The Golden State Warriors achieved their revenge for the mark left by the Cleveland Cavaliers on their 73-win season last year by conducting a 4-1 gentleman’s sweep of Cleveland to take the 2016-2017 NBA Finals.
LeBron James, Kevin Durant, Stephen Curry, Klay Thompson, Kyrie Irving and Kevin Love played in the same NBA Finals, and all there was was whining. Complaining about super teams, not enough defense, too many sweeps, not good enough for a sweep, the officiating—and so on. When did we as NBA fans get so spoiled? Reason being the theme of this Finals, apparently, was dissatisfaction from everyone I talked to. Here are three reasons why this was one of the best NBA Finals in recent memory and maybe further.

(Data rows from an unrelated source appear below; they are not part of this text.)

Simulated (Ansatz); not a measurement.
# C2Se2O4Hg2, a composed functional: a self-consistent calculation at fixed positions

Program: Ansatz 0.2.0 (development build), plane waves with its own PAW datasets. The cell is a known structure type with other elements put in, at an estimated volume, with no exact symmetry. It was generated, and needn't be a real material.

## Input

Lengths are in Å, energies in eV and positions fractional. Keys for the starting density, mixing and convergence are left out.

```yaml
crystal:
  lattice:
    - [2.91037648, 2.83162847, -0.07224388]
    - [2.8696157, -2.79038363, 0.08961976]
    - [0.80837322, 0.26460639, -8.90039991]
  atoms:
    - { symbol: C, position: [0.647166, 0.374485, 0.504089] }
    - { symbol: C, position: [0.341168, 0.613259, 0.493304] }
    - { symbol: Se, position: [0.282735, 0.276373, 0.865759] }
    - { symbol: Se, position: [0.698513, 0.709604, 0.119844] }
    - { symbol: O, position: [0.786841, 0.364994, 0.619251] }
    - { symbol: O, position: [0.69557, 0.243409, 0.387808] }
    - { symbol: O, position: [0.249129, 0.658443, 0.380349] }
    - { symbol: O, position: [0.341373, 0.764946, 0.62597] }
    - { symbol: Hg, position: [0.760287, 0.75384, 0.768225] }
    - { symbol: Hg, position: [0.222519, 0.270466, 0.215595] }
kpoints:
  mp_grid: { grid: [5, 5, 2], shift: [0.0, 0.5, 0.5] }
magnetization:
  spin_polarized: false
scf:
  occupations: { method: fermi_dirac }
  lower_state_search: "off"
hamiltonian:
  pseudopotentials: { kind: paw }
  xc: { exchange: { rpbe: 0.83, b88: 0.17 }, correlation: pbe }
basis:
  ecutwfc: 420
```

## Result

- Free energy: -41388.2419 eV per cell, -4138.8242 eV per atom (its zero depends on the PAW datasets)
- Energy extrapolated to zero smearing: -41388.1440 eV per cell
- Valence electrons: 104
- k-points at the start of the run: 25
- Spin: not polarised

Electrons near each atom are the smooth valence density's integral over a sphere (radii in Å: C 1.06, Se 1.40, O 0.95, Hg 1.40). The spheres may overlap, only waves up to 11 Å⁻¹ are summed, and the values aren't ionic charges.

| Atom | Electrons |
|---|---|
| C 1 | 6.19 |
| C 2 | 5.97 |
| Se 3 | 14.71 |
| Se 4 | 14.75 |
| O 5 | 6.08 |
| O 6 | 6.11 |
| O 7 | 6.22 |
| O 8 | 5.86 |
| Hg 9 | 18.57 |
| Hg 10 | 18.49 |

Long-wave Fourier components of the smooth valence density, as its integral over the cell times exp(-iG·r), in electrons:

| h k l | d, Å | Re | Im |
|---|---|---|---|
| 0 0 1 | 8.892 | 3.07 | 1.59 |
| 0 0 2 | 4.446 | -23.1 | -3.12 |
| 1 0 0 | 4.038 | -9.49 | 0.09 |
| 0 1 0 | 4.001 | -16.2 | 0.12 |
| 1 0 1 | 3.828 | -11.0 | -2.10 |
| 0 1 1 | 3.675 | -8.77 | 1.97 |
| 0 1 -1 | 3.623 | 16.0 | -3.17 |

1 – The record books were rewritten. Setting aside any franchise or playoff record and only looking at NBA Finals records broken, this was a ridiculous Finals. It was the first time the same two teams have faced off in three consecutive years. In game four alone, the Cavs set a record for points in a quarter (49), in a first half (86), three-pointers made in a half (13) and game (24), while LeBron passed Magic Johnson in Finals triple-doubles with nine. Both sides also combined for 154 points in a half, another record. It should also be noted that the Warriors broke the record for three’s made in a quarter with nine the game before, while joining elite company with a 15-1 record, something done only twice before. The Warriors also had a ridiculous 122-point average throughout the Finals, another record. The Warriors also set a record in the Finals with a 15-game win streak through the playoffs until game four of the Finals. The Warriors also tied the NBA Finals record for fewest turnovers in a game one with four. Durant also made his way into the record books, becoming just the sixth player ever to score 30 or more points in every Finals game of the series; Meanwhile LeBron, for his part, averaged a triple-double for the first time in Finals history. Sensational.
2 – The talent present was astonishing. Between the two starting rosters, 11 players have made an All-Star appearance (another record). For the starters alone, 30 All-Star games were represented. LeBron, Irving, Curry and Durant are all players every team in the league would build around. All of them consistently take over games for their teams and are not afraid to take the big shot with the game on the line. The players behind them— Klay Thompson, Draymond Green and Kevin Love—are all stars with the ability to control games in their own right. But they do not just score; with the starters for both teams combining for 163 double-doubles in 2017. The games were high-scoring affairs because of the insane amount of talent in the games, not because of poor defense. The silky way that these stars of the sport, players that have bested the world more than once in basketball, against one another to constantly push the bar of greatness was something to behold.
3 – The Finals showcased the changes in the game, not the flaws. Yes, more points are put up than before, the stats go up in gobs and smaller players can find success around the rim because of differences in how the game is called. None of this made the Finals bad. Every sport, even one as set in stone as baseball, changes and evolves with the incoming talent that shifts from one skill set to another over years and decades. Every sport changes the rules set by those before in an attempt to make the game safer, or more entertaining to watch. When looking at the Finals, instead of complaining about the defense, take note of the ease in which these players can create their own shots, get to the rim, pull-up, catch and shoot, as well as facilitate.
Wrapping it all up –
Super teams are going to happen as long as we continue to dumb down an entire career to how much jewelry a player retires with. When legacies are made by raising a banner, we can expect those players to be good enough to control their fate and try and make sure they end up as one of the greats.
All of this should not takeaway from what we saw in five games. The incredible efficiency shown by both teams along with the ability for so many players to launch a deviating attack from deep, as well as drive to the basket was matched by every super star’s willingness to give up the ball and facilitate for a bucket. And while all the wins ended in large margins, the constant deep threat always kept one team in it and most of the opening three quarters offered only six or so points of separation. These were great games—do not let pessimistic NBA fans tell you different.